New Artists, Old Songs: Introducing
Will Cookson, Robert Nottingham, Daphne Willis, Good Harvest & more!
We’ve been in hiding for a few weeks while the school year kicks in, calibrating against the winds of change as they rail against the tide. What better time to feature the new sounds of the season? Read on for coverage of Sufjan Stevens, Fleetwood Mac, Johnny Cash, The 1975, The Beatles, Joni Mitchell and more from a set of emerging artists and newfound discoveries well worth a second listen.
We start today with a bit of pianissimo whisperfolk with tense undertones and swells from Bristol-bred alt-folk songwriter Will Cookson, who made us cry with his take on this Sufjan Stevens cover. Cookston’s newest album Ghosts of the Morning Sun will hit the skids in October. Feature track Worthing Beach is intimate and epic, with sweeping arrangement, wistful voice and an aching heart; we’re happy to have it, and eager for more.
- Will Cookson: Death With Dignity (orig. Sufjan Stevens) [2016]
Like a fragile field recording, this amateur Bandcamp find – a secondhand cover, built by stripping down Halsey’s dreamy indie electropop b-side – lingers in the psyche, a haunting heartmurmur heard long after the last gently plucked note fades. Kudos to Bostonian singer-songwriter Maryam Raad, about whom we can find no more but this and a single single; if and when that changes, we’ll let you know.
- Maryam Raad: I Walk The Line (orig. Johnny Cash) [2016]
And now for something completely different: a refreshing acoustic-swing jazzfunk rock take on a familiar Fleetwood Mac classic from husband and wife duo The Symbols, exclusively released here on Cover Lay Down. Equal parts Django and Hendrix, the track is a delight, with powerhouse pop in the throat and an audible grin on the lips of lead singer Mer Sal making for the perfect compliment to cymbal-crashing percussion, backup singer oohs, and Grammy-nominated hubby Jasco’s string-bending wizardry.

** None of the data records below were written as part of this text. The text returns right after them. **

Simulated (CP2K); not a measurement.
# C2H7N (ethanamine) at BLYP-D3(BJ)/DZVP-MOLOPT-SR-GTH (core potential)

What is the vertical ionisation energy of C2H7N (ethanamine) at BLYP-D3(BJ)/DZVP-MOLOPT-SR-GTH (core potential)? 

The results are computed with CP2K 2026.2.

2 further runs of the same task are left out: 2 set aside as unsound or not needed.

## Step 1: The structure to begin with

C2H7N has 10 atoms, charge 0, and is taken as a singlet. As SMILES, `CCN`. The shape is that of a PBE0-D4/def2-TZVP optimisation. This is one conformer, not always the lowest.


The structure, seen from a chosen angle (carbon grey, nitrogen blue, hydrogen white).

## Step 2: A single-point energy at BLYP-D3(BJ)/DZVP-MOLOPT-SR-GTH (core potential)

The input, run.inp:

- The Symbols: Gold Dust Woman (orig. Fleetwood Mac) [2016]
A little pop, precisely done; a little jazz in the slippery tone, and more than a little soul have us falling in love with Daphne Willis, whose summer release Come Together takes on five Beatles songs in a set that gently combines the best of Stevie Wonder, Mazzy Star, and Imagine Dragons without losing a whit of authenticity. Willis hails from Nashville, but there’s Chicago in her history and sound, too; with a voice like that, odds are she’ll be from everywhere soon.
- Daphne Willis: Something (orig. The Beatles) [2016]
It’s over a year old, but a failed attempt at focusing a coverlook lens on the songbook of The 1975 leaves us nonetheless with this dear, raw, gently poppy track from Manchester singer-songwriter Robert Nottingham – a standout radiopop reminiscence translated into the solo, pensive mold. We’re having trouble putting this one down, and you will, too; head on over to his pages on Bandcamp and YouTube for more than forty more great coversongs performed live and at home.
- Robert Nottingham: Somebody Else (orig. The 1975) [2015]
LA-based producer/vocalist duo OKKO‘s brand new world-beat cover of Heartbeats, originally by The Knife and famously transformed for the folkworld by indie transformationalist Jose Gonzalez, turns the secondhand into contemporary gold with sitar, synths, and eastern percussion, making the track, the first in an intended series of Indian and Yoga-inspired transformations of popular song from a duo whose previous work includes “cowrites with Cyndi Lauper, singing on Britney Spears tracks, and pop releases in Sweden,” an auspicious harbinger of what may come as they take on Nirvana, MGMT, and more.
- OKKO: Heartbeats (orig. The Knife) [2016]
Like the tight, aching harmonies of First Aid Kit, but prefer your Swedish vocal harmonies a little less sharp? Then it’s time to try this gorgeous new version of Joni Mitchell’s Woodstock, which belongs in the pantheon right alongside Darlingside and Heather Maloney and Crosby, Stills, Nash and Young: crisp, clear, and tight as an indian drum; sort, soaring, smooth and pure as springwater, lovingly presented in its native video form as the artists intended, and with a Coldplay cover from the same barn session as a bonus. Kudos to harmony-and-guitar duo Good Harvest for a perfect pairing of song and singers – we’ll see at least one of these songs again in our best of 2016, for sure.